We will learn the properties of piezoelectric material and the characteristics of various microphones and how they function. We will also investigate LabVIEW's capacity as a testing device.


FYI Microphones are transducers that convert variations in air pressure caused by sound waves into electrical signals. The sound waves cause the air to vibrate; these vibrations are captured by a diaphragm. A diaphragm is a thin membrane that vibrates when hit by a forece, like a sound wave. The microphone then translates these vibrations into electrical current. How this happens depends upon the type of microphone being used.

Carbon microphones are very simple mechanisms. They were invented for use in the first telephones. The resistance of carbon dust is changed by variations in pressure caused by the movement of the diaphragm. This affects the electric curent flowing through the microphone.

Dynamic microphones use electromagnetism to generate an audio signal. A wire coil surrounding a magnet is attached to a diaphragm. Sound waves hitting the diaphragm cause it, along with the coil, to vibrate. Sound waves of different frequencies cause the diaphragm and coil to vibrate at different speeds. The movement of the coil within the magnetic field produces a small, varying current.

Figure 1: Dynamic Microphone Construction

In a condenser microphone, a static charge exists between the diaphragm and the fixed back plate (this charge is supplied externally, usually by a battery). As the diaphragm vibrates, the distance between the fixed back plate and the diaphragm changes. This alters the capacitance of the diaphragm back plate capacitor. This fluctuating capacitance varies the electric current passing through the microphone, generating an audio signal.

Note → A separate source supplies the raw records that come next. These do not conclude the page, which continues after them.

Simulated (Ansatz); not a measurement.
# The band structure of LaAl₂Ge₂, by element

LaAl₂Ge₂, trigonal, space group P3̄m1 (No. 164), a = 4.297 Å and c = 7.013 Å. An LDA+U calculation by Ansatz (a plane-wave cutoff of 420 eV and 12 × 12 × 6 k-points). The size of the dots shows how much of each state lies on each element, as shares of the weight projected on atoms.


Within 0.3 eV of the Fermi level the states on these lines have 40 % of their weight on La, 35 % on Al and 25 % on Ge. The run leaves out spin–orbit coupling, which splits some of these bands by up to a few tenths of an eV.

In a ribbon microphone, a thin metal ribbon, acting as both diaphragm and coil, is suspended in a magnetic field. The ribbon vibrates in response to sound waves, generating a small, varying current.1

For this lab, we will be building a piezoelectric microphone. Certain crystalline materials exhibit piezoelectric behavior when pressure is applied to them. When you attach a diaphragm to a crystal, sound waves hitting the diaphragm will apply pres­sure to the crystal causing it to change shape (piezo in Greek means pressure). This action generates an electric current. Your team will be using a piezoelectric strip to accomplish this2

Figure 2: Piezoelectric Microphone Construction

You will be using LabVIEW's TimeFreq VI to test the quality of your microphone. The VI simulates both an oscilloscope and a spectrum analyzer. An oscilloscope is a piece of test equipment used to plot electrical voltage vs. time, while a spectrum analyzer displays the frequency characteristics of an electric signal.

The TimeFreq VI uses two graphs to analyze the quality of your microphone. The first is a waveform graph. This graph plots voltage against time. Ideally, a signal composed of one frequency would have a graph that is smooth and continuous. The higher the amplitude of the graph, the more sound the microphone picked up. See Figure 3.

Figure 3: Oscilloscope plots: single frequency and noisy waveform

The second graph used to analyze your microphone is called a fast Fourier transform (FFT) frequency analysis graph (see Figure 4). It plots frequency against gain. An ideal FFT graph of a signal composed of one frequency would have one large peak. This graph would also be smooth. If your graph is not smooth your microphone is picking up the desired sound wave, but it is also picking up unwant­ed background noise.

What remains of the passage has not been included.